Wednesday, October 24, 2007

From one extreme to another

Click on any photo to enlarge it.

We travel northward into more and more remote country. Each day is a little hotter than the last as we enter the state of Queensland. In Longreach as we’re studying the excellent exhibits of Stockman’s Hall of Fame*, a fellow visitor tells us that the little town of Winton, just a couple hundred kms up the road, is celebrating a long weekend with its bi-annual Bush Poetry Festival and concurrent Outback Festival. Eureka, we’ve struck gold! This is also the town where Banjo Paterson first performed his ditty “Waltzing Matilda” (Australia’s unofficial national anthem). The historic North Gregory Hotel, host to the poetry performances, generously opens its dusty, back parking lot to campers. They even provide showers in the hotel. Just beyond the parking area is Arno’s Wall: an ongoing project of encasing old stuff in adobe and cement.

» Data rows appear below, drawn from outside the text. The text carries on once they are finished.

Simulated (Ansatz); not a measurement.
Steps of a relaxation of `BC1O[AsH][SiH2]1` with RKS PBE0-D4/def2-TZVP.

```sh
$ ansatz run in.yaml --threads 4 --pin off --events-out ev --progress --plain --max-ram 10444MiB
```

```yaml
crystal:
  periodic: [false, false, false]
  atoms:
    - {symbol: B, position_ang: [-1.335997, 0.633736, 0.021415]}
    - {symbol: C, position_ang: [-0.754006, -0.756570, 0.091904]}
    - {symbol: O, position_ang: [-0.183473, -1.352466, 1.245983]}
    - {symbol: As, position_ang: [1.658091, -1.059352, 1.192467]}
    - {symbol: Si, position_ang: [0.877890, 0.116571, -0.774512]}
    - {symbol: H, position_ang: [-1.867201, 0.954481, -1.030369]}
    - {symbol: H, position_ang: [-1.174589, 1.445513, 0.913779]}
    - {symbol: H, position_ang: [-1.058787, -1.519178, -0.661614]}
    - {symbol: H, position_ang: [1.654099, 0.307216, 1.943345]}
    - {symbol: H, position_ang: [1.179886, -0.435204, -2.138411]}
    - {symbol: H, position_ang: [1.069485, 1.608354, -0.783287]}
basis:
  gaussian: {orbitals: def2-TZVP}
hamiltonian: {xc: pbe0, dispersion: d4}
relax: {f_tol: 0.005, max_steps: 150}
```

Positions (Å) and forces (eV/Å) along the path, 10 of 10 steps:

Our Winton stay turns out to be a major trip highlight, worthy of gushing and blathering ad nauseam. Bush poetry is like the writing of Mark Twain in verse, featuring humanity’s funniest, saddest, and most poignant foibles. Poets come from all over Australia. We are entertained from 7:30 am till noon for three days. For further poetry and memorabilia we visit the Matilda Centre.

As if that’s not plenty for a town of fewer than 2,000, Winton is also the original home of QANTAS Airlines. The meaning of the name? Queensland and Northern Territory Air Service.

We devote our afternoons and evenings to the Outback Festival. When we belly up to the bar for a beer on the first eve, we encounter these Three Musketeers, emissaries of Reliance Corp, distributers of BP Petrol. In addition to buying us plenty of beer and even treating us to dinner at the local Chinese joint, they are wildly funny and full of travel tips, some of them perhaps actually useful. Troy, Steve, and Mike, it was a genuine pleasure, mates!

Throughout the festival there are assorted performances, yabbie (crayfish) races, a truck (promoting tyres) which practically catches fire over and over as it burns melting rubber skidding in circles, various “ironman” and “ironwoman” competitions, etc. Most spectacular is the “Dunny Derby.” Over two dozen homemade dunnies (outhouses) are pulled/pushed by their teams in a grand chariot race/obstacle course. To begin, the jockeys must run with underpants at their ankles to leap onto their toilets. The humor of the dunny graphics and official commentary is, well, straight from the toilet.

In case you’re seeking the strongest man in the world, your search is over. The Guinness Book of World Records will tell of Derek’s feat of pulling this very road train (truck cab and FOUR trailers weighing 80 tons) more centimetres than any other person ever.



Pushing beyond Winton into the very jaws of the inferno, we discover that our air conditioner does nothing more than deliver the outside hot air to the inside. With temperatures climbing to 40 degrees C and beyond (over 100 F), our bones are melting. When we reach the Gulf of Carpenteria we find this actual size sculpture of the largest estuarine croc ever captured in the world: 28 ft 4 in! (1957)






Desperate to cool off we book it east to the tropical rainforests of Queensland’s high, hilly Tablelands. We have our air-con repaired (ahhhhhh), then revel in the green scenery. It’s like a different planet… or at least New Zealand.



There are breathtaking waterfalls, rocky rivers, outrageous strangler fig trees, tangled jungle growth, and all of it alive with the sounds of colorful birds. It’s lush and beautiful on its own, but infinitely more so to us, having been in the dry dry dry outback for so long. What a contrast.

After several days hiking and exclaiming we brave the mythical, 4wd-only Bloomfield Track north to Cooktown on far-out Cape York Peninsula. It’s a spectacular trip, with river crossings and 33% grades on some hills.

And when we feel too hot, why, we just turn on the air!

*Throughout Australia we observe the cultural clash of the Aboriginal people and the Aussies of European descent. The Longreach historical exhibit states it well: “It was a delicate co-existence, underpinned by profound differences in the relationship of each to the land. To the European pastoralists, the land was essentially an economic resource, the key to wealth, social status and political power. Deeply entrenched in their attitudes were the core Christian values that the land should be tamed and made ‘productive.’

“To the Indigenous people, it was almost the reverse: the people belonged to the land rather than the land to the people. The land determined the identity of every person and their network of social and political relations, and was central to the construction and transmission of knowledge.”

2 comments:

Anonymous said...

Oh, wow that croc was really huge!
I just love these jungle pictures, I just noticed Art somewhere on the bottom. Next time he should wear a brghter shirt.
love CPJ

Anonymous said...

I have just one query: Did you get free shirts from those funny petrol guys?!